Not sure which you mean. I have a 3200x1800 13" display + Firefox and the practicaltypography font looks amazing. I basically had to read the whole article just because of the joy of the typography. Medium looks washed out in comparison.
That answers my question then - on the 1440x900 13" MBAir, the black lettering from Practical Typography is jarring, and unpleasant to read for long periods of time for me, but Medium flows very well - and I read tons of material on their site.
PT is just very unwelcoming for me to read - both the diamonds all over the place (which reminds me of the PCL printout when you didn't have the correct font installed), and the assault on my eyes. Perhaps on a higher-resolution retina display it works out better (and perhaps Medium suffers somewhat in comparison)
I'm on a few-years-old Lenovo laptop with an ordinary 1366x768 display, and it looks fine to me. What browser are you using? Can you take a screenshot?
> basically had to read the whole article just because of the joy of the typography
I second this sentiment! He's a much better typographer than he is an author. An early paragraph reads, in full, "So, a few words about that." I also disagreed with all his points (e.g. I'd love to just type text as I'm doing into this comment field here with almost no formatting input choices, and get an article like his.) What he would call "eating out of the peanut butter jar".
The way he ended his essay was weak and not convincing. (I don't want to make money off of my writing directly.)

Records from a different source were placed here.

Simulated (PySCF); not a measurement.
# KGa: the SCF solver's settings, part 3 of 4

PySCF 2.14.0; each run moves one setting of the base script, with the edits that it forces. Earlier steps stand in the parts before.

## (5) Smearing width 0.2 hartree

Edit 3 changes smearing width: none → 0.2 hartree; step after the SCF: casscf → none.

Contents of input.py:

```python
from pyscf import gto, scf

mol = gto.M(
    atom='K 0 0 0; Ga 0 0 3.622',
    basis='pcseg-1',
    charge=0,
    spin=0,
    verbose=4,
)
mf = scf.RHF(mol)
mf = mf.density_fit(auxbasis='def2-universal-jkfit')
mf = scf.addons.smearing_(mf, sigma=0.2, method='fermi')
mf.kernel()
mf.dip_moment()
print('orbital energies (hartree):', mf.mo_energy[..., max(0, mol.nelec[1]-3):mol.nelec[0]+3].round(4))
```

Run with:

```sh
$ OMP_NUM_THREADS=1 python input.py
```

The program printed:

But the typesetting on his byline. Wow.
I was blown away by the typography and found it an absolute pleasure to read. I'd love to have my writing typeset as well. I read through his whole essay despite not agreeing with much (any) of the content.
Does it? I don't see where he's making the claim that the reason you should listen to him is because he is a better designer than the folks at Medium. In fact, he says "[m]edium’s homogeneous design works and reads well." The claim he's actually making seems to be about issues of openness, ownership, and authorial compensation, specifically that users are trading those things away for the fit and polish of medium's platform.
Unrelated, maybe it's a platform-specific problem? I found his site to be quite readable. Things like line-height and line-length appear to have been chosen with care, and he takes great pains to get all the typographical details right. The use of a "◇" to indicate links is...eccentric, but whatever.
I'm on a MBP with OS X, and I was almost distracted by how much I liked the design of the page. The way links worked (on desktop, at least) was really interesting, even though it seems so obvious once it's done.
I read the whole book recently (almost obsessively) and I think the font is great. I don't think there's some technical thing going on, I think you (and other commenters here) just don't like the font, which is your prerogative of course.
The font is way too big in both cases, but aside from the former's weird slidy header effect and the latter's weird diamond link effect, they both seem comparably pretentious.
Compare: https://medium.com/@willgossin/the-uncanny-valley-race-merit...
To:
http://practicaltypography.com/billionaires-typewriter.html
[Edit: Also - no HTTPS? And No Favicon?]